Despite the disappointment, Grieve is philosophical about the successes of this campaign.

“It’s gutting, of course,” she told www.qpr.co.uk “But as devastating as it is – and it is – we have to look at what we achieved with a brand new team.

“I’m really proud of everyone, seeing how well everyone has gelled throughout the season. We have a great set up – Steve Quashie and his staff are brilliant – and, for me, nothing has been lost this season.”

Grieve was one of a few players who decided to remain as a QPR player during the summer as the club was rebranded as ‘QPR FC Women’.

This saw graduates from QPR in the Community Trust’s ‘QPR Girls’ scheme join a handful of more experienced players to make a new team, while the old ‘QPR Women’ formed independent club Hounslow.

Seeing so many young players in the current Rangers team brings a smile to the face of Grieve, who is able to look back on how much the women’s game has progressed since she started.

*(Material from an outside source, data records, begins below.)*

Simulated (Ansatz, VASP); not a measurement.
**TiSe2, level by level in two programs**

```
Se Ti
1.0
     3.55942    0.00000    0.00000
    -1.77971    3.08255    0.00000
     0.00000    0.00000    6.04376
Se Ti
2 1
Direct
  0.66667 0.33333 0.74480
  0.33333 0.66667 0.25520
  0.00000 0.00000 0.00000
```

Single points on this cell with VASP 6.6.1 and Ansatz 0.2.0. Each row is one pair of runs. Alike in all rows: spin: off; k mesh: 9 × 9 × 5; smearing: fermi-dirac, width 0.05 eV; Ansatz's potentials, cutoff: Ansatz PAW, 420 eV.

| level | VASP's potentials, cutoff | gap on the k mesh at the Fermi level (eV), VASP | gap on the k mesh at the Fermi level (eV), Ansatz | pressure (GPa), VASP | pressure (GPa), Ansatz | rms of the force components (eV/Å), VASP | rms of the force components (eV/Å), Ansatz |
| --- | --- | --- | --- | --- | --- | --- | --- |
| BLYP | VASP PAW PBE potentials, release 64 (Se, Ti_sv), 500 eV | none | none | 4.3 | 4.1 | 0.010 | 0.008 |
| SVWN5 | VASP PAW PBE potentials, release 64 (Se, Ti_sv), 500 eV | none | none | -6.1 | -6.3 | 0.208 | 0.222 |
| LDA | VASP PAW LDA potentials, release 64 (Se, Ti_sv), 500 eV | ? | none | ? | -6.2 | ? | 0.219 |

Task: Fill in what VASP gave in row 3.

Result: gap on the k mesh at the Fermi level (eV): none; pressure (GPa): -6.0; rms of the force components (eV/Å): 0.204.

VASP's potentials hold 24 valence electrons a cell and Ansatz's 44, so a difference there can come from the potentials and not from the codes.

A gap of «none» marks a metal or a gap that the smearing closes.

She said: “The change is massive. When I first started playing, there weren’t even girls’ teams where I lived. You had to play for a boys’ team until you got to a certain age.

“Now you have female footballers to look up to, players who are earning a live from football and having it as their full-time job. When I was younger, it was no more than a hobby. For most men and women, it will always be just a hobby but there is now an elite group of women who can have a career in football.”

She added: “Attitudes have changed and there has been a total shift in mentality. Little boys and girls are growing up knowing female footballers now and that is great. Women’s football has become a sport in its own right and that is what it always should have been.

“I think men’s and women’s football are very different but lots of women dedicate their lives to being the best they can in football, so it is only right that they are being recognised now. It’s nice to see.”

Grieve balances playing for QPR with her work as a gas engineer and she says that the club’s understanding of her work is one of the many reasons why she enjoys representing the R’s so much.

She said: “Sometimes I’m on call when we’re training and I have to run off the side of the pitch and take an emergency phone call and then run back on again!

“Balancing things can be really difficult because quite often on the days when we train I am working in Ipswich, so I have to drive for three hours from work in rush hour over to west London. I’m very fortunate in that I can manage my own time a bit and the club appreciate that.”  

Little boys and girls are growing up knowing female footballers now and that is great.